Finding a way to look anew

VISUAL ART: TWO FINE SOLO exhibitions currently running in Dublin are representative of a significant strand of contemporary…

VISUAL ART:TWO FINE SOLO exhibitions currently running in Dublin are representative of a significant strand of contemporary art and, more specifically, painting. The two artists, both fairly young, are Ciarán Murphy, at the Douglas Hyde Gallery, and Damien Flood, at Green on Red. It's not that their work is of a piece: they are each following distinct, separate lines of enquiry. But both show paintings, mainly quite small in scale and sparing of colour, with an approach to subject matter that is at once allusive and ambiguous. And as images per se, what they do could be described as fragmentary and oblique.

Murphy, we are told, works from photographs. In fact he collects lots of photographs from different sources, images that seem to him to hold out the possibility of a painting. A photographic look comes through in the paintings he makes from them, but often in a very spare, selective way, as though he is leaving much of the information out of the image. He’s not just simplifying or streamlining it, that is to say, he’s actually making something almost abstract. So there’s nothing of the style called photorealist about his approach.
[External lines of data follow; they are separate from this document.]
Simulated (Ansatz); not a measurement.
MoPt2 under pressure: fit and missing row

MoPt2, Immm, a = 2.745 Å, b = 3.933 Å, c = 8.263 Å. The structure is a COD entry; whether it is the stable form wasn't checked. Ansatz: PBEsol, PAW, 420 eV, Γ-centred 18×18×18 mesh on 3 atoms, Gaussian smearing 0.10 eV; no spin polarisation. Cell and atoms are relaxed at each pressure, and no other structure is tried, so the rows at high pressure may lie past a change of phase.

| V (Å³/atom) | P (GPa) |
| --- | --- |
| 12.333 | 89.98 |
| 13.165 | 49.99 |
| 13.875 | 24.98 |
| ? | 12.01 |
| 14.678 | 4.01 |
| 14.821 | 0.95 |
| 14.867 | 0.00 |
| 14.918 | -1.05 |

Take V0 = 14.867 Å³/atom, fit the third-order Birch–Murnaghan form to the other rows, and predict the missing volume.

There is clearly an awareness of the history of painting in what he does, though. It’s interesting that while he is a felicitous painter, technically, with a nice touch and obvious competence, he steers clear of any kind of polished consistency. He prefers inconsistency, with sometimes a brusque, offhand manner and sometimes a more nuanced, considered approach to brushwork. More often than not the paintings have a slightly pallid, distanced quality, as though referring to something remote, something in the depths of memory.

Hence, perhaps, the melancholic tone to his work mentioned in a brief catalogue note.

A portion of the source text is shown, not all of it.